How to Keep Track of Customers and Job History as a Tradesperson
Mar 22, 2026
The Most Expensive Thing You Can Forget
A customer calls. "Hey, you did some work at my house last year — can you come back?" You say yes, drive 30 minutes to the address, and stand in the driveway trying to remember what you did, what parts you used, and where the shutoff valve was.
Or worse: a regular customer calls someone else because you never followed up after the last job. They weren't unhappy — they just forgot your name because you didn't have a system to stay in touch.

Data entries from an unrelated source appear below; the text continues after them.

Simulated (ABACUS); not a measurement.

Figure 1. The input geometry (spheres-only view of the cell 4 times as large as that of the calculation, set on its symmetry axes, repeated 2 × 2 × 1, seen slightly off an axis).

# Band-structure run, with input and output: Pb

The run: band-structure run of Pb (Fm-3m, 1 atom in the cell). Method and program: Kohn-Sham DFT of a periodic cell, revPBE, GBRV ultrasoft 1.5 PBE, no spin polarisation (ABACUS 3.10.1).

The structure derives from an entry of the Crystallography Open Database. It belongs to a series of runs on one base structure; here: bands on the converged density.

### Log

Repeat customers are the most profitable part of any trade business. They don't need convincing. They don't shop around. They call you because they trust you. But only if you remember them — and they remember you.
What You Should Track for Every Customer
At minimum, keep a record with these fields for every customer you serve:
Contact information
- Full name (and spouse/partner name if relevant)
- Phone number (cell preferred — that's where they'll text you)
- Email address (for invoices and follow-ups)
- Service address (not always the same as billing address)
Property details
- Gate code or lockbox combination
- Dog in the backyard? Note it.
- Where's the main shutoff / breaker panel / HVAC access?
- Parking instructions (especially for commercial)
- Property type — rental, owner-occupied, commercial
Job history
- Date of each visit
- What you did — specific description, not "plumbing repair"
- Parts used — brand, model, size
- What you charged
- Any issues or follow-up items ("recommend replacing supply valves next visit")
Notes
- Preferences — "customer prefers text over phone calls"
- Billing info — "landlord pays, send invoice to [email]"
- Anything unusual — "main line runs under addition, camera showed roots at 47 ft"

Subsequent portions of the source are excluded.